Lambda Example: Generate Fibonacci series

PeterBartholomew1
Silver Contributor
Sep 03, 2023
lori_m
I suspect it is the demands of memory management that kills the REDUCE/VSTACK. I had the idea of splitting the calculation into smaller blocks. I had visualised nesting REDUCE but, when I followed the logic of partitioning the problem to the extreme, I finished with a scalar calculation that does not require REDUCE. That was when I decided to dig back and resurrect the binary tree idea that I had used in the pre-helper-function days.
Ways of performing Accumulation with Dynamic Arrays - Microsoft Community Hub

I think it should be possible to combine the binary tree with a basic calculation using MMULT (maybe 512x512 might be a reasonable size). A combination of a fast calculation method and reducing the bisection levels should be a double payoff.

One thing I still need to do is to take another look at your multiplication algorithm using convolution. The number of digits your Fibonacci calculation reached was amazing.
lori_m
Iron Contributor
Sep 02, 2023
Nice recursive bisection method! There's no chance I'd have been able to figure that out... I will need to spend more time studying this!

It seems bisection is a bit faster for general accumulations and REDUCE/VSTACK is several times slower on a thousand or more rows. Removing the extra LET variable in the thunk method gave a slight performance increase and was equally fast for Fibonacci series when returning a single column (combined with mtarler's BIGADD function).

I also included an optimised MMULT version for comparison using scaled down matrices. The 3 step version was about 50% faster than SCAN on both 4000 and 40000 rows. It should be possible to extend this to n steps, but I don't know if going beyond 3 steps would make much difference - and I couldn't work out the logic to do that yet anyway - but if I do I plan to revisit the FFT algorithm because it follows much the same algorithm.

In general Python will be considerably faster and there are also optimisations for big integers. For example running '%timeit fib(100000)' takes just 5.25ms to return all 20899 digits. In Excel however much of the gains will probably be lost in data transfer so I think lambda solutions are not going away any time soon.
AccumulationBisectionRecursions_LM.xlsx649 KB
PeterBartholomew1
Silver Contributor
Aug 29, 2023
lori_m
I have run a number of tests summing 4 columns by various methods including picking up and dusting down a recursive bisection approach that I wrote before Lambda helper functions and array shaping functions came out. I have included a Thunk solution with your MAP concept. I am not absolutely sure I have got the code right but the performance is acceptable.

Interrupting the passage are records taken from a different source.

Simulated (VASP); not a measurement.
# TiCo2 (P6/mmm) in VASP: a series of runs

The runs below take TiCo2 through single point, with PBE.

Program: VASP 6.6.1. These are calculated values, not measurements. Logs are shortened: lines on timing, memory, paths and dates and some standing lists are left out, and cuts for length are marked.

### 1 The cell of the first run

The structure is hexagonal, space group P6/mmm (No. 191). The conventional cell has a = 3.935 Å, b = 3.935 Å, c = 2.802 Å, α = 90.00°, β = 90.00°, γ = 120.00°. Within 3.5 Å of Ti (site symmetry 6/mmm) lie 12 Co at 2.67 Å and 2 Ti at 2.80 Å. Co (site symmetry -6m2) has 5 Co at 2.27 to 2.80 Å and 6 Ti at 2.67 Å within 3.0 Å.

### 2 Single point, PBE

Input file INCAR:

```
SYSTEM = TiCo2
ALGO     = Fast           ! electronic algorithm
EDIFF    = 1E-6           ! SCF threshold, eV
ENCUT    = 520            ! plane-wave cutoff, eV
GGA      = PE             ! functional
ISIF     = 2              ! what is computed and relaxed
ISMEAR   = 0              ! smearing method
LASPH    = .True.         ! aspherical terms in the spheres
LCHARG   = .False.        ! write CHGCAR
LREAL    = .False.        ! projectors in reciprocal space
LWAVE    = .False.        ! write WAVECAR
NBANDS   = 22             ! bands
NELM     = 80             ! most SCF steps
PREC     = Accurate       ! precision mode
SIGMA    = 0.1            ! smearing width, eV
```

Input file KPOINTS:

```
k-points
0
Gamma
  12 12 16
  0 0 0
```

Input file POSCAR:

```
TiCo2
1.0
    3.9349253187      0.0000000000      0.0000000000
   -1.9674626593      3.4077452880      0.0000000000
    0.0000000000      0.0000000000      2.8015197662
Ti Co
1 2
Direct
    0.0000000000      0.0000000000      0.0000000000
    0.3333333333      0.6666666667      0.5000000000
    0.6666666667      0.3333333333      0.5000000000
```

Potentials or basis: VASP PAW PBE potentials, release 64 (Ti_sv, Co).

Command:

Now it may be possible to do some of these things in Python but that is some way off for me!
AccumulationBisectionRecursions Development.xlsx489 KB

Iron Contributor

Aug 20, 2023

Playing with the concept a bit more, it could be worth defining a generalised SCAN function that applies to both types of setup. For Fibonacci sequence,

=SCANLIST({0,1},SEQUENCE(1000),LAMBDA(acc,i,MMULT(acc,{1,1;1,0})))

or for horizontal accumulations

=SCANLIST(SEQUENCE(ROWS(data),,0,0),SEQUENCE(, COLUMNS(data)),LAMBDA(acc,i,CHOOSECOLS(data, i) + acc))

and the definition can be hidden from view if desired:

SCANLIST=LAMBDA(initial_value, array, function,
    LET(
        list, LAMBDA(vector, LAMBDA([i], INDEX(vector, i))),
        indices, SEQUENCE(
            ROWS(initial_value),
            COLUMNS(initial_value)
        ),
        acclist, SCAN(
            LAMBDA(initial_value),
            array,
            LAMBDA(acc, i, list(function(acc(), i)))
        ),
        MAP(
            IF(indices, acclist),
            IF(array, indices),
            LAMBDA(acc, i, acc(i))
        )
    )
)

lori_m
Iron Contributor
Aug 19, 2023
Hi Peter, I must admit I had replied from my phone to the previous message without examining your file - looking more closely I see your formulas are running horizontally across the table. As Sergei implies, I think you'd need to transpose the Fibonacci setup and augment the MAP parameters to include column indices. I didn't check closely but perhaps a setup similar to below would fair better?

=LET( n, ROWS(data), m, COLUMNS(data), thunks, SCAN( LAMBDA(SEQUENCE(n, , 0, 0)), SEQUENCE(, m), LAMBDA(thunk,i, LET(acc, CHOOSECOLS(data, i) + thunk(), LAMBDA(acc))) ), MAP( IF(SEQUENCE(n), thunks), IF(SEQUENCE(, m), SEQUENCE(n)), LAMBDA(thunk,i, INDEX(thunk(), i)) ) )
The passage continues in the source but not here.